President Trump addressed the nation Monday night delivering an upbeat assessment of Operation Epic Fury’s first month, declaring Iran’s navy gone, its air force in ruins, its missile and drone production capacity dramatically curtailed, and its top leadership dead. He said negotiations are ongoing but that if they fail, the United States will simultaneously strike every Iranian electrical generating plant, while stopping short of targeting oil infrastructure to give whatever government emerges some capacity to survive and rebuild.
Doug Bandow, senior fellow at the Cato Institute, former special assistant to President Reagan, and author of Foreign Follies: America’s New Global Empire, joined Dan Proft on Chicago’s Morning Answer to offer a sharply dissenting assessment of where the campaign stands and where it is headed.
Bandow opened by acknowledging that the American military has performed with extraordinary competence and that Iran’s regime is genuinely malign. But he argued that military success is not the same as political success, and that measured against the political outcomes the administration sought, the campaign has thus far achieved none of them. Trump initially suggested the conflict could be resolved in three or four days. That timeline has passed. The president spoke of regime change in terms that implied the incoming Iranian leadership would consult Washington on its composition, a scenario Bandow said has not materialized. The figures who have emerged to replace those killed are in his assessment not moderates but a younger, more nationalistic revolutionary generation. The son of the Supreme Leader, whose father, wife, and reportedly a child were killed in the strikes, is not, Bandow said, likely to be inclined toward reconciliation. The national security adviser who was killed had been viewed as a pragmatist by regional standards, and his replacement is described as a more radical Islamist. Changing pieces on a chessboard, Bandow said, is not regime change.

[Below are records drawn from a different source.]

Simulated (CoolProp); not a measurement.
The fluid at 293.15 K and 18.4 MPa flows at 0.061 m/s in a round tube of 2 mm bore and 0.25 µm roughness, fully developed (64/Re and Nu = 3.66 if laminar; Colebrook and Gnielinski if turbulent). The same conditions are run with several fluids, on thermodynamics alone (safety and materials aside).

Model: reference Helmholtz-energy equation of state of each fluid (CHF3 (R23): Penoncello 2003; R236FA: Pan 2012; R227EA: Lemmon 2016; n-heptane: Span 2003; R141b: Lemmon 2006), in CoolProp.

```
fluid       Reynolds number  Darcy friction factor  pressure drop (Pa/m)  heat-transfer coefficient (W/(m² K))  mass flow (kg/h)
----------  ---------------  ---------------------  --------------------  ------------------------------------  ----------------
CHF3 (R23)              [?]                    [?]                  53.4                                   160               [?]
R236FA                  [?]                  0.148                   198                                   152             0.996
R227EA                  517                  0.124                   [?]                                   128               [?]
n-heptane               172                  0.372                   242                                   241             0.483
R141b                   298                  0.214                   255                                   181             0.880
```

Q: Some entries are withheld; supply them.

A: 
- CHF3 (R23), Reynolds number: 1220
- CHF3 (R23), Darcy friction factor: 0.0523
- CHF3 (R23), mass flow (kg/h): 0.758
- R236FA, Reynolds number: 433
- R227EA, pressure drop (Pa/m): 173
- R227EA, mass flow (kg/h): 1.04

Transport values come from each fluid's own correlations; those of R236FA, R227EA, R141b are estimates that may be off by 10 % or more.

He pushed back on the argument that even a surviving but severely weakened Iran represents a generational setback whose strategic benefits outweigh the costs of the conflict. He said the Gulf states, while publicly aligned with the United States, are in a more complicated position than their statements suggest. They did not want this war because they knew they would become targets, and now that they have been targeted they want the United States to finish it, but they are acutely aware of their vulnerability to Iranian retaliation against civilian infrastructure. The United Arab Emirates, which has more fighter aircraft than Great Britain, has not entered the conflict directly precisely because doing so would invite the kind of Iranian response against civilian targets that could be catastrophic. Qatar has already lost roughly a fifth of its natural gas production capacity, with restoration expected to take months if not years. Kuwait derives approximately seventy percent of its water from desalination plants, and Iran has already struck one Kuwaiti desalination facility in what Bandow described as a deliberate warning shot. If Iran were to systematically target Gulf desalination infrastructure, he said, the result would be a humanitarian crisis on a scale that the entire region, and much of the world, would blame on the United States.
Bandow said he is skeptical of the argument that Iran’s retaliatory capacity has been reduced to negligible levels by the campaign to date. Iran began with thousands of missiles and thousands of drones, and while significant quantities have been destroyed or expended, the remaining arsenal is real and is being used at a measured pace calibrated to avoid triggering the most severe American response while keeping steady pressure on the Gulf states and on Israel. Iran has been obtaining drones from Russia, he said, and both Russia and China have strong incentives to help Iran rebuild its capacity as a way of imposing costs on American power without direct confrontation. Russia in particular, he noted, has every reason to view support for Iran as a form of reciprocity for American assistance to Ukraine.
On the nuclear question, Bandow raised what he described as a painful irony in the killing of Ali Khamenei’s successor, who had been criticized within Iran for not racing toward a nuclear weapon. The strikes that eliminated that pragmatist, he said, may have removed one of the internal voices restraining the nuclear program, while the campaign as a whole has demonstrated to whoever now controls Iran that the only reliable deterrent against American military action is nuclear capability. Iran retains its nuclear materials. If it chose to enrich them, the path to a weapon could be considerably shorter than before the campaign began, and the people now making that decision are more radical than those who made it previously.
Bandow argued that a diplomatic path existed before the campaign began and was being actively explored. The Omanis and British had relayed to Washington that Iran was offering significant concessions in ongoing negotiations at the moment the strikes began, a claim Bandow said has been confirmed by regional intermediaries. He said Trump appeared to model his Iran approach on the Venezuela operation in which Maduro was removed with a relatively precise military action, but that Iran is a fundamentally different and more complex situation, with a far larger territory, deeper ideological roots, a population that has historically rallied against foreign attack, and the demonstrated capacity to impose serious costs throughout the Gulf region even from a position of military weakness.
He closed by noting what he called a striking contradiction at the heart of the current American posture: the United States is conducting sustained military strikes against Iran while simultaneously lifting sanctions on Iranian oil to prevent energy market disruption, meaning Iran is currently shipping more oil at higher prices than it was before the campaign began. That combination, Bandow said, is difficult to characterize as a coherent strategy, and he expressed concern that the path from the current situation to a stable, negotiated resolution is considerably less clear than the administration’s public optimism suggests.